Before she was statutorily raping Justin Bieber, Selena Gomez was a simple television star. She made her name on a show about wizards living near New York University so you know there is a lot of pretentiousness in the show. The show was much more than wizards living pointless lives in an overly sensitive environment in New York City. Wizards of Waverly Place was about wizards living pointless lives in an overly sensitive environment as a family.
(Aww they’re pretending like they’re actually going to talk once the show gets cancelled)
The show stars Selena Gomez as Alex Russo. Alex is your typical wisecracking, smarter than everyone else teenage girl. You know, the average teenage girl in real life. Remember that episode of Jeopardy when Ken Jennings lost to a 15 year old girl? I don’t. Alex is incredibly sassy and uses her wizard powers a little too loosely at times. This usually leads to the conflict on the show which makes no sense because if she was so smart wouldn’t she learn?

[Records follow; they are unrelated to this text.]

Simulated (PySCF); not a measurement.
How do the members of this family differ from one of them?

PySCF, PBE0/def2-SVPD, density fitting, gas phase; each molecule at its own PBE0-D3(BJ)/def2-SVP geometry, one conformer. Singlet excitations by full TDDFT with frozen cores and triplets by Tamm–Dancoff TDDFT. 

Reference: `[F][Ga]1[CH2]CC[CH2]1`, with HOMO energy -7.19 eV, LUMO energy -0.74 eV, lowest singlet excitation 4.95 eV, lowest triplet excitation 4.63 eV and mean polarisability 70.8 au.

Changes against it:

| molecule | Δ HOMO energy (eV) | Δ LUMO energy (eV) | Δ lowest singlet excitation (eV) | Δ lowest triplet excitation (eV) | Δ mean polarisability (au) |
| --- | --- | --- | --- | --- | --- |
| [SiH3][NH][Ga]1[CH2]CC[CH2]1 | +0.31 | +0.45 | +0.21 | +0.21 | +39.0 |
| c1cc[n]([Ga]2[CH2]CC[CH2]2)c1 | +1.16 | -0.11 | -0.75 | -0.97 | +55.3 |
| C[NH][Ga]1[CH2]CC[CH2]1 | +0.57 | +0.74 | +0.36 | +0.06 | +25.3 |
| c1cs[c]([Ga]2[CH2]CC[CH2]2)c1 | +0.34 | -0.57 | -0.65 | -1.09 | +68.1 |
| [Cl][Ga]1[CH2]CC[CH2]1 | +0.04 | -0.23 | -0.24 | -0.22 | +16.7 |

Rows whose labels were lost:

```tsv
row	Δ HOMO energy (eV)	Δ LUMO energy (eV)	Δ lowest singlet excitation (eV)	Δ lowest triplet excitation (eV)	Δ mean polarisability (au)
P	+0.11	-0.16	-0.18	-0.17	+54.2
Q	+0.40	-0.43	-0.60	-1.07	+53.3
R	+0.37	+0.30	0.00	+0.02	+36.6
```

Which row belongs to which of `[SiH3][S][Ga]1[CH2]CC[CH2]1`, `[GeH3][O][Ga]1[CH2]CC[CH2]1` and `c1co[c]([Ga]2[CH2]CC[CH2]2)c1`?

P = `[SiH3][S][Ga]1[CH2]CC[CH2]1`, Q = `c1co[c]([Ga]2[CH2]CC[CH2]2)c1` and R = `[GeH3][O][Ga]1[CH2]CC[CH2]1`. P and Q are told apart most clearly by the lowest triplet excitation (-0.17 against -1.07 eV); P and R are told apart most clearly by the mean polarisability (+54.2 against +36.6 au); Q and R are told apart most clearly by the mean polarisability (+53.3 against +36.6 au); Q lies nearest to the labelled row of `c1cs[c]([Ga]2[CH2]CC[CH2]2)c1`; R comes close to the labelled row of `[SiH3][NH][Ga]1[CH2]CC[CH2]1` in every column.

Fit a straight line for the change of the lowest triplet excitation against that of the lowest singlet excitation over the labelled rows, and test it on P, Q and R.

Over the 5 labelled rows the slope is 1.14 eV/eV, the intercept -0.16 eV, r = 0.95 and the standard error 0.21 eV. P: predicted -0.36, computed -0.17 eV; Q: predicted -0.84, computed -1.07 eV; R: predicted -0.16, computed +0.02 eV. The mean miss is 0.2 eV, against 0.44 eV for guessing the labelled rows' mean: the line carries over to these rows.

Alex also has two brothers, an older brother named Justin and a younger one named Max. Justin is dopey and a bit girl crazy while Max is dopey and less girl crazy. They were pretty lousy characters with no real differences between them. The show’s main plot is centered on the idea that only one child from each wizard family can become a wizard. They have to go through wizard school taught to them by their wizard dad, Dom Deluise’s son. It is in these classes they learn different spells like how to pour ketchup onto hot dogs or get really slutty as soon as you turn 18 like Selena has done. Kudos to her. She wins.
(“What’s for birth control again?” – a drunken just waking up Alex Russo)
The dad is your typical bumbling idiot father that so many of these shows produce. The mom is Spanish which justifies them having Spanish children. Usually this is how things work. Irish people have Irish children. Spanish people have Spanish children. Kuwaiti people have Kuwaiti children. And Jewish people don’t have any children, at least that’s the rule I plan to implement when I become supreme overlord of the planet. We know she’s Spanish because she has a nice ass and speaks in Spanglish sometimes. That’s all it takes these days to be a certain race.
As is the case with any show, there are many side characters. There’s Alex’s best friend, a female named Harper because apparently no one names their baby girl Debra anymore. Then there’s perhaps the greatest character of all-time, Frankie. Frankie is a little fat kid who wears a track suit and sexually harasses Alex. I guess when you sell newspapers for a living you have a lot of downtime to degrade young women.
(He has more thumbs up in this picture than TV shows he will ever be on ever again)
Now what’s my opinion of this show? It’s like any show from this Disney era. It was simply created to make Selena Gomez a star. It took her dating a little blonde girl named Justin before she actually became a household name. The show’s main problem was the fact Disney aired the same episodes continually. Perhaps this was because I didn’t watch it much after the first season. I must have seen the episode where they get a dog that happens to be a dragon 50 times. Wizards is good background noise. To call it more than that is reasonable but not necessary. I feel like someone should high-five me after that diss.